May 2 marks the 10-year anniversary of the passing of poet Al Robles. Al Robles was conferred much respect as a poverty scholar of POOR Magazine and remains an ancestor board member of the POOR Magazine family.
Robles’ life was centered on the notion, the struggle to “take back our lives”—our histories, languages, art, land—all of the things whose legacies live in our skin, our blood, all of which have been stolen or commodified/co-opted.
One of POOR Magazine’s mottos is “nothing about us without us.” Robles dedicated his life to telling the stories of Filipino-American elders who were forcibly evicted from San Francisco’s Manilatown neighborhood. This removal was fueled by real estate speculation, the same force that evicts elders and families today—such as Iris Canada, a 100-year-old black elder in the Fillmore—locked out of her home while at a senior meal program.
Therein lies the situation—voices, experiences, histories/herstories, lived experience—locked out, becoming, through foundation grants, endowments, scholarships etc., a project or case study for an academic or some other with degrees and privilege to write about, take pictures of, document etc.

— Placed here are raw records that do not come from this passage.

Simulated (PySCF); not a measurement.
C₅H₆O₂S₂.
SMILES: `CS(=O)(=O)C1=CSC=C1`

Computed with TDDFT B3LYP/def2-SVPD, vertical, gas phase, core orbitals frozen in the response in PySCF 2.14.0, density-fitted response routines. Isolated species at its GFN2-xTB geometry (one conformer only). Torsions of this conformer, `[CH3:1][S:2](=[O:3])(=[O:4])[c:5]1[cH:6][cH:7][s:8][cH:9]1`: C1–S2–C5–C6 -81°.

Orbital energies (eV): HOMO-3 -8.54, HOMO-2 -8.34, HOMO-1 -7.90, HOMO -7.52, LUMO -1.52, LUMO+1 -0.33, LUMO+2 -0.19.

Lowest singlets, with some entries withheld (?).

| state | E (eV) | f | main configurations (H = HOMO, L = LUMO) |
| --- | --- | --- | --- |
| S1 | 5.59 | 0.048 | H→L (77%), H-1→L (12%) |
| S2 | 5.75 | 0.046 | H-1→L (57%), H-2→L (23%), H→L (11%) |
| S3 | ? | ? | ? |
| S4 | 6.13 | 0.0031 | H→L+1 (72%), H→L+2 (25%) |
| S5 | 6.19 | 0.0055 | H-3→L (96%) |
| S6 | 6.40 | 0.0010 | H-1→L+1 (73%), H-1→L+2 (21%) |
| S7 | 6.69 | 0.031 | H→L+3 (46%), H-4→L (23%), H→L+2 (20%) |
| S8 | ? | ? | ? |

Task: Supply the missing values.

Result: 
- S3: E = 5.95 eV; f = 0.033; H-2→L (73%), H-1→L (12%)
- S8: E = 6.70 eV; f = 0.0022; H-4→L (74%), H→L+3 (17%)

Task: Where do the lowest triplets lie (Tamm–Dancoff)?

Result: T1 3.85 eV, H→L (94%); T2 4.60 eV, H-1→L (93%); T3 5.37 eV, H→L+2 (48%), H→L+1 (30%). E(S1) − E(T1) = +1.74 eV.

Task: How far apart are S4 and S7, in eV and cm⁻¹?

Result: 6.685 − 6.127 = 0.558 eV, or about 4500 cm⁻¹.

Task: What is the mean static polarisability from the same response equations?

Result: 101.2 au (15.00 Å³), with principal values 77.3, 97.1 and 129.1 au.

Al Robles himself was steeped in academia for a time. The poet/historian attended USF, a Jesuit university and was introduced to the philosophies of Thomas Merton, among others. However, the neighborhood that produced him, the city’s Fillmore, was close and the sounds of jazz, the struggles of the black and brown and yellow people of the neighborhood—the mixture of sounds from tongues stained with soy sauce, hot sauce, vinegar, picked pig’s feet—would not allow him to forget or fall to what POOR Magazine calls the cult of separation or independence.
He couldn’t forget the voices, the sounds of the workers, the voices from the fields where the seeds of Manilatowns across the US were planted long ago. Those voices, those elders—their ‘mata’ catching him, never letting go, sharing their stories, their lives with him—a poet—over a plate of rice and fish. What more was there? So influenced was Robles by the Poverty Scholarship of these elders, of the brown and black people whose daily lives and struggles moved in his blood that he dedicated his life to poetry and to helping take back the life and lives of his community. He wrote of his evolution to Poverty Scholar:
I travelled far back into the past
Searching for Ifugao Mountain
All the things I’ve learned
I threw out of my mind
All the books I’ve read
Were not worth one roll
Of toilet paper
And on the value of the knowledge of people in the barrios, and in the ghettos where he spent so much of his life observing the poetry, the sadness the tragedy and the triumph of life—observing those people whose experiences were not given credence or where vastly devalued:
Who is to say
The weeds are not
The roots?
Who is to say
The roots are not
The weeds?
The work of Al Robles and other poverty scholars of POOR Magazine (Al Robles was a board member of POOR until his passing in 2009) are featured in POOR Press’ newest book, a beautiful collection of essays and poems and manifestos called “Poverty Scholarship: Poor People Led Theory, Art, Words & Tears across mama Earth.” This book is an extremely important text for schools, political groups, healers, community workers—all who are working to take back lives and create a better world—to embrace. It is a declaration, a new plan:
It’s called sharing the wealth
The accreditation and linguistic domination
Flipping the hierarchy
Of who is an expert
Who is a scholar
This book delves into practical ways in which Poor-People led education can inform the ways in which media is created, how service is provided, the liberation of landless and Poor People from poverty pimps and the multilayered world of social work that is a vortex that fees off people whose lands have been stolen, languages erased and whose presence is maligned, ostracized and criminalized.
The art and poverty scholarship that sings out from the pages of this people’s text brings about the emergence of hope and healing. One of Al Robles’ favorite songs was the jazz standard, “Tenderly.”
This book speaks with the fire of our indigenous blood and history, and tenderly shows us that there is another way — tenderly in a society that gives grudgingly. This book is a declaration of emergency and a guide book to regaining our bodies, spirits, hearts and minds. It is desperately needed at this time when, more than ever, we need to, as Poverty Scholar Al Robles said, “Take back our lives.”